The leasing sector has reported improved relationships with its OEM partners, as emerging brands begin to challenge established manufacturers across multiple aspects. That is according to the association’s latest Member OEM Relationship survey, now in its second year.
Following the inaugural report in 2024, this year’s results show a small increase the overall satisfaction leasecos feel towards their OEM partners, with the average score improving to 7.1 out of 10 (vs 6.6 in 2024). While the overall trend of the 2025 report shows small increases, the introduction of the Net Promoter Score (NPS) metric underpins the variance that is being seen across the sector.
The overall NPS of the 27 manufacturers featured was +3.7, despite the top five performers all achieving scores of 40.0 or more.
A small number of categories saw relationships between leasing companies and OEMs go backwards since 2024. Among those, access to vehicle data and availability of connected services saw the biggest decline.

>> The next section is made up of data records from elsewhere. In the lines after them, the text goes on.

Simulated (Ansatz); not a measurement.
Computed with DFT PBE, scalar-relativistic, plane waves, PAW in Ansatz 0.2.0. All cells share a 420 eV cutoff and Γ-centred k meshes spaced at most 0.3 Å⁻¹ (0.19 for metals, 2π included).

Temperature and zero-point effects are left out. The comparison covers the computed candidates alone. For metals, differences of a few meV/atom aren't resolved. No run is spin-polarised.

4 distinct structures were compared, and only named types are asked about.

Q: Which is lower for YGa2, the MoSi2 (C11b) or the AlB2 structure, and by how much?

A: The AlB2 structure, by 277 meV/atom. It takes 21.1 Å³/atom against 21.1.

Although emerging and ‘up and coming’ brands have strengthened their position – and grown in number – year on year, the best-performing OEM across the board was BMW. This is a repeat of the performance in 2024 and underpins the value leasing companies place in OEM partners that offers strong products and service across multiple categories.
Speaking to Fleet News, BVRLA head of research and insight, Phil Garthside said: “Some OEMs are clearly setting the standard, while others have an opportunity to improve by adopting best practices.
“The new entrants are working hard to get on leasing company radars and it’s paying off. They’re not just adding variety to choice lists; they’re competing on service and ease of doing business.”